The rules are that the phone is to be kept off and in the students locker. Otherwise the phone is a constant distraction to the learning process. Either to the student using the phone or the other kid being texted in another class. Every time I take a phone off a kid it's always "a call from my mother." Sorry kid, Mommy needs to learn to call the main office and ask to have you dismissed. It's a system that worked for the 90 years prior to 9/11 and there's no reason it can't work for parents and their kids today.

That being said, if this kid had come to me before class and said he was expecting a possible call from his deployed father. I would let him answer and then take the call quietly out into the hallway.
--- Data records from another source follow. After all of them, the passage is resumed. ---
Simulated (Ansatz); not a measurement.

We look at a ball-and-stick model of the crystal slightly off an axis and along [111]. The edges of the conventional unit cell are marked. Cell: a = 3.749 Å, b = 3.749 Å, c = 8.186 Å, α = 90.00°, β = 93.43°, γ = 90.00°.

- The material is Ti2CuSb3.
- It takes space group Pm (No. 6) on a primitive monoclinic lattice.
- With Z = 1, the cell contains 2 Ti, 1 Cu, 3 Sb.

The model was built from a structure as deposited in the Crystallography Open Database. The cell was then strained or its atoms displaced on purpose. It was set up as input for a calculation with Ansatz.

The story is lacking in details but I'm going to give the school the benefit of the doubt here. The kid probably didn't discuss the possible call before class. The teacher would have no idea why the kid is answering the phone in class and past experience would be that the call is another in a long series of cell phone related disruptions. The teacher, needing to maintain classroom control probably ordered the student to cease their disruptive behavior and relinquish the offending device. The student being a child probably did not reason with the teacher effectively and mearly informed the teacher that they were talking to a parent. The teacher hearing that every time they talk to a child about illegal phone use probably did not assume that the parent was a serviceman and this may have been the last time the (from his own admission) troubled boy may ever hear from his father. Emotions most definitely got out of control. Probably by both the student and teacher. They're probably even more out of control as the kid doesn't sound like an honors student and the teacher probably has had disruptions from the boy before.

You and I know nothing of the past history of discipline issues the school faces with this student and classes in general. You and I don't know anything about the level of student commitment this class has. Today it's the cellphone from this kid. Tomorrow it will be the cellphone from another kid. Next week it will be an iPod.

That this made national news is an indication of how fucked up our priorities as a nation are. Snowflake there isn't going to learn that had he merely cleared the call with the adult in charge of the classroom prior to taking the call that things would have worked out. Instead the lesson is that kids can do whatever they want in the classroom so long as mommy goes to the newspapers to complain. What should have been a lesson in civility is now a public embarrassment for the school. Now every phone call is going to be from someones father in a war zone. Every disruption during instruction time is going to affect every student. The outrage here shouldn't from this one jackass kid and his parents. It should be from the parents of every other kid in the class over the loss of instruction time when these snowflakes lose control.

If the student had answered the call and said to me "This is my dad in Iraq. It's the only time he can call. Can I take this into the hall?" I would say yes even if he hadn't asked for permission before class. I doubt very much that is how the event played out.


(A side note here... If you are accused of disrupting classroom time and go on national TV to defend yourself, clean up. Every judge knows that criminals can borrow a suit but showing up to court in a dirty t-shirt shows either contempt for the seriousness of the charges or a lack of understanding about your end of the social contract. In either case, it's an indication to the judge that you may not belong in polite society. The same case is true here. I'm going to assume trailer trash dumbass and say the kid knows nothing about good manners.)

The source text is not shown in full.